Ideally, a succession plan will have an internal candidate ready for promotion: advancing a rising star’s career and providing continuity with minimum controversy and a positive message to the workforce that capable people who do well will be recognized and rewarded.

Often, however, hiring from outside is required. If the company has a competent HR recruiting function, direct ads and in-house screening may be effective for lower and some midlevel positions.

For more important midlevel management or specialist positions, outside assistance may be needed. There are many recruiting companies. By going to any networking event, it is hard not to collect business cards from such firms.

Most recruitment firms offer contingency searches. Usually the process begins with interviewing the hiring managers and agreeing on a job description and compensation range. The recruiter ideally provides a long list of candidates and works with the client in coming up with a short list. In reality, the contingency recruiter usually relies on names from their database, or active job seekers. The recruiter may do some fundamental reference and credential checking before the final offer is made. The success fee is normally in the range of 20 to 30 percent of the first year compensation, including regular bonuses.

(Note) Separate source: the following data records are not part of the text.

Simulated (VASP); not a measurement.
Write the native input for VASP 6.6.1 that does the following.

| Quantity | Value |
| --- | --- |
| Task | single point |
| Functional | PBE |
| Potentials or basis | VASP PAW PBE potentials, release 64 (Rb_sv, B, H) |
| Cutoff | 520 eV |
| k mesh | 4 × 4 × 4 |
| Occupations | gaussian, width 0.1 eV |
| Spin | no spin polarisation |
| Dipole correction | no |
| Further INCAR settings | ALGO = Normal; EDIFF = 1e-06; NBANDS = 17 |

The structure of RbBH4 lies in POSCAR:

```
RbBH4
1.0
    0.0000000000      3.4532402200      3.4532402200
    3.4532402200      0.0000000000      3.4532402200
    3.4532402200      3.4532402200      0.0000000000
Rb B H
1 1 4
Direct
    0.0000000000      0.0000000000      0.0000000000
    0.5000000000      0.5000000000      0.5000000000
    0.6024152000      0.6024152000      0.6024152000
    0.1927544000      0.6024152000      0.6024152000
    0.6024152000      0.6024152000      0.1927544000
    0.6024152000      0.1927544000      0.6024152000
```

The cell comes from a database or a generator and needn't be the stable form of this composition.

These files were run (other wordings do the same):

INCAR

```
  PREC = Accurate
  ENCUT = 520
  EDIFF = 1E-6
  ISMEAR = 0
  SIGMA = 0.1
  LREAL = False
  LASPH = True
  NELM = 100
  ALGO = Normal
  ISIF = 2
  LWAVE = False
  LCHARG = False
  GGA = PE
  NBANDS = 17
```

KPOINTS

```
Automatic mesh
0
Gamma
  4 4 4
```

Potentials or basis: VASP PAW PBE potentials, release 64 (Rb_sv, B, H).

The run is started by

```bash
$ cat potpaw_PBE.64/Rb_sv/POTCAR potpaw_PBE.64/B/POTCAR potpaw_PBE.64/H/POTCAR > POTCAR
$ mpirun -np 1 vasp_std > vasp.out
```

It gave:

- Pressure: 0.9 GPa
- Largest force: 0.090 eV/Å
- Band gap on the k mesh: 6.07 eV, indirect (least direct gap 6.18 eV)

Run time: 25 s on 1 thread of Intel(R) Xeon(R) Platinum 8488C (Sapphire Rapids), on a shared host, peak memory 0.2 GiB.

For lower-level positions the contingency approach is preferred, since a wrong hire is not likely to be a strategic setback. However, a hire of the wrong senior manager can be costly in terms of negative impact on the organization and lost time.

Some recruiting companies claim they do both retained and contingency searches. In reality, these are contingency recruiters that are thrilled to be paid up front – but still deliver a contingency-class service.

There is also a small number of retainer-only search consultancies that focus on identifying, evaluating and attracting “C-suite” executives (CEO, head of region or country and positions reporting directly to the region/country head) – and sometimes accept engagements one level lower. These senior professionals partner with the client in a consultative process aimed at selecting organizational leaders. Success in these partnerships depends upon a shared focus built on trust, candor and responsiveness throughout the process.

The search is conducted through an exclusive engagement with fees billed at the start and throughout the process. Consultant and client collaborate in determining leadership needs and defining executive positions. The consultant leads in identifying well-qualified individuals, selecting those best suited through a comprehensive evaluation process, and convincing them that the company/opportunity is a proper step in their career progression. Meanwhile, retained search consultants provide employers regular, detailed progress briefings.

This methodology proves to be the wisest option for senior leadership and other strategically critical hires. Some employers avoid retainer search due to the perceived costs, although in reality the total amount is not significantly higher than a contingency fee, and the risk of lost opportunity cost or reputation damage is greatly reduced. Most retained search firms are paid the equivalent to 33 to 35 percent of the total annual compensation, or in some cases a fixed fee not linked to compensation.

According to the Association of Executive Search Consultants, “Retained executive search consulting is a specialized form of management consulting. In addition to locating high-quality candidates, the retained search firm should provide information and feedback that not only helps direct the client’s search for executive talent but can also be used to run the client’s business more effectively. This feedback may include general market research regarding how the client’s organization is perceived in the market, competitive intelligence, and what kind of recruiting strategies may or may not be working at any given point in time.”

Retained searches most commonly take place when one or more of the following conditions apply:

Replacement of incumbent: There are times when a very high level of confidentiality must be maintained. As with other professional services firms – attorneys, accountants and strategic consultants – disciplined senior executive search professionals fully understand how to work with total discretion.

Difficult to find individual: Access to high-level executives who are not on the job market is fundamental, as is capability to invest time and resources thoroughly researching the target universe to identify key players.

Difficult internal promotion: Shareholder compliance (or internal debate) may necessitate a thorough look at external candidates in conjunction with independent evaluation of internal candidates.

The retained consultant will invest much more time than a contingency firm in understanding the client’s corporate culture, key executive personalities, vision, strategy and business objectives, and will be able to communicate this effectively to qualified individuals. Out of this process may emerge the “compelling story” critical to attracting a star executive.

A retained search firm will rigorously conduct reference checks with a broader range of people than those suggested by the candidate. It is in the best interest of the consultant as well as the client to flag concerns before an offer is finalized.

Most companies say “people are our most important asset,” yet often default to hiring friends of friends, applicants from newspaper or Internet ads, or resumes thrown at them from many sources. This may work for lower/midlevel positions, but tossing the dice when filling any key leadership role isn’t acceptable in today’s corporate environment.

In summary, there are a broad range of situations requiring different hiring strategies. The hiring executive has several options, and one recruiting strategy rarely fits all needs.